Student Debt Resource

6: Revised Pay as You Earn (REPAYE) Plan

/ Student Debt E-book

Established by the Department of Education on October 27, 2015, the Revised Pay as You Earn (REPAYE) plan is a new income-driven repayment plan. The Department of Education made the plan available to student loan borrowers on December 17, 2015. 

The REPAYE plan caps your monthly payment amount at 10 percent of your monthly income. If you are enrolled in the REPAYE plan, any outstanding balance is cancelled after 20 years of qualifying repayment if all loans were received for undergraduate study. For those with any graduate or professional study loans, any outstanding balance will be cancelled only after 25 years of qualifying repayment. 

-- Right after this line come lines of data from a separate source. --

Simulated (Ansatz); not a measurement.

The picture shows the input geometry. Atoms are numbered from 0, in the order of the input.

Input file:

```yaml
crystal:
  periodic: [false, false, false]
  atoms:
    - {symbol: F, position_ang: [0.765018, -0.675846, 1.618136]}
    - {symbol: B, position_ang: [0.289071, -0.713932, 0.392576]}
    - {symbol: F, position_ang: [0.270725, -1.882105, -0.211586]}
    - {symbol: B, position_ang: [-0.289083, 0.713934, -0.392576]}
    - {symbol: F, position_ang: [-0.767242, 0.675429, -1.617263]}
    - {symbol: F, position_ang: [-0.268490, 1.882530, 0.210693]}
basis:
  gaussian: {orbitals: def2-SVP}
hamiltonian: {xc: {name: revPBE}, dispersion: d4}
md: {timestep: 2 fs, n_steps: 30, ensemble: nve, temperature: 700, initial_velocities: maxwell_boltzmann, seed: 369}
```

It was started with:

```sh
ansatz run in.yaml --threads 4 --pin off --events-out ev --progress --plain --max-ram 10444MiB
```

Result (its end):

Qualifying for the REPAYE Plan 

Like the ICR plan, the only qualification for entering into the REPAYE plan is having eligible loans. There is no requirement for when the loans were taken out and no requirement that borrowers have a partial financial hardship.  

Eligible loans include: 

Direct Subsidized  Direct Unsubsidized  Direct Grad PLUS  Direct Consolidation  FFEL Loans If converted into a Direct Consolidation 

Loans that are not eligible include:  

  • Loans from state or private lenders are never eligible for repayment under the REPAYE (or any IDR) plan. Avoid borrowing private loans if you want to preserve the ability to enroll all your loans in REPAYE. 
  • Parent PLUS Loans are not eligible for repayment under the REPAYE plan. Federal consolidation loans that repaid Parent PLUS Loans are also ineligible. 
  • Federal Perkins Loans are only eligible when part of a Federal Direct Consolidation Loan. However, Perkins Loans include their own cancellation provisions. Before consolidating a Perkins Loan, you should consult with the school from which you obtained the loan to find out whether you can benefit from cancellation. These provisions will be lost if Perkins Loans are consolidated. 
  • Federal loans in default cannot be repaid under the REPAYE plan. 
Paying under the REPAYE Plan 

Under the REPAYE plan, payments are always 10 percent of your discretionary income, regardless of payment amount. This differs from the PAYE and IBR plans, where payments are capped at the amount you would have paid in a 10-year Standard Repayment Plan at the time you entered repayment. Borrowers with higher incomes may want to consult the loan simulator to ensure that remaining in the REPAYE plan would not result in a payment amount above what one may otherwise be able to pay under any of the other repayment plans.  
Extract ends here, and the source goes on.